Doomsday Kingdom, The
The Doomsday Kingdom
Nuclear Blast Records/Universal Music Australia
Reviewed By Andrew McKaysmith
I opened up the promo files to the self-titled album from The Doomsday Kingdom not expecting much. This is another review where I had no background on the artist. What a bloody surprise I was about to receive!
The Doomsday Kingdom is the new project for critically revered bassist and songwriter, Leif Edling. Edling may need some introduction for the uninitiated. As the chief songwriter and captain of Candlemass, he is responsible for some of the greatest heavy metal ever recorded. It's a big statement, but when your band's catalogue includes the albums Epicus Doomicus Metalicus ('86) and Nightfall ('87) it's a thoroughly deserved acclaim.
I've not followed the man's exploits between and through Candlemass' various line ups, however a browse of Wikipedia entries under his name reveal a host of bands and artistic contributions. He has certainly kept up to date with the ever evolving trends and production techniques the past 30 or so years have offered.
If you are a fan of most of Candlemass' material, then you will love what Edling and company have done on The Doomsday Kingdom. There are parts of the album that remind me of the potential in a particular era of an influential post NWOBM outfit. I'll get to that shortly. First, why would you listen to The Doomsday Kingdom if Candlemass are still around?
The vocals of Niklas Stålvind are the crown jewel on this album. Thoroughly supported by the thick guitar of maestro Marcus Jidell (check out his resume for a seriously impressive list of contributions). Even without Edling's signature and brand I'd suggest that Stålvind is destined for big things. That could be The Doomsday Kingdom or elsewhere. Stålvind sounds like another excellent unsung metal vocalist, David Bower from the reactivated NWOBHM band Hell. I appreciate the reader may not be familiar with Hell but do check them out if you do end up listening to and liking The Doomsday Kingdom.
The advance tracks available via Apple music are an accurate representation of the album ("A Spoonful of Darkness" and "Hand of Hell"). For mine the highlight is "The Sceptre" with its "Reigning Blood" middle eight sounding even more ominous than the reference track.
Now. To what I was referring to earlier.
There was a period after the release of Countdown to Extinction ('92) up to and including Cryptic Writings ('97) that Dave Mustaine penned some the most stupendous riffs, musical passages, and vocal cadences ever released under the Megadeth moniker. Across this era there were also some heinous flaws that saw at least one of those albums barley listenable by today's standards. If Mustaine had reached out to Edling for a chat he would have obtained a soothsayer's opinion on the relationship between riffs and tempo. (He could also have steered well clear of Max Norman and Dan Huff...)
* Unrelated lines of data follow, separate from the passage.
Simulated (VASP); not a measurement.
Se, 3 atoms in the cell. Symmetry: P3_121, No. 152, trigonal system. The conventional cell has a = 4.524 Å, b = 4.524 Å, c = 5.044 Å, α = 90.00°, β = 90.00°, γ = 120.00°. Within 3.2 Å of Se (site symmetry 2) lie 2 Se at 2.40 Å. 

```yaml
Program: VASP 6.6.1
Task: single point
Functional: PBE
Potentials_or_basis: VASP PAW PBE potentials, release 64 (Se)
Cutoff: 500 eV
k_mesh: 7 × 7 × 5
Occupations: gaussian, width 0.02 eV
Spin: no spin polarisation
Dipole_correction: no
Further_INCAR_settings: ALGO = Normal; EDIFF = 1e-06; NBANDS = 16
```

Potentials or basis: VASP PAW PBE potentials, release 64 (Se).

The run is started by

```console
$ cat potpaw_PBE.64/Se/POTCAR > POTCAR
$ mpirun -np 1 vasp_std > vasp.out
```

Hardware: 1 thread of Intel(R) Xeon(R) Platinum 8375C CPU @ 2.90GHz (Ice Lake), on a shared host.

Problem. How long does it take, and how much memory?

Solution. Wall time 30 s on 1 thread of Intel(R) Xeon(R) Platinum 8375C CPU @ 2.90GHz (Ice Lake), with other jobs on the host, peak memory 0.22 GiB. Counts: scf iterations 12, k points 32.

After the passage of time many aspects of a song are revealed as to where their most appropriate place would have been. Compared to their fate, results may often vary. Edling simply gets this relationship better than Mustaine or most others ploughing the genre as he seems to understand what sounds best well before the needle is first dropped on the finished product.
I've said in another review that great riffs simply aren't enough. That was in relation to a band ironically releasing an album on the same label at the same time as The Doomsday Kingdom. One thing I can say positively, great riffs and Leif Edling are a tremendous combination.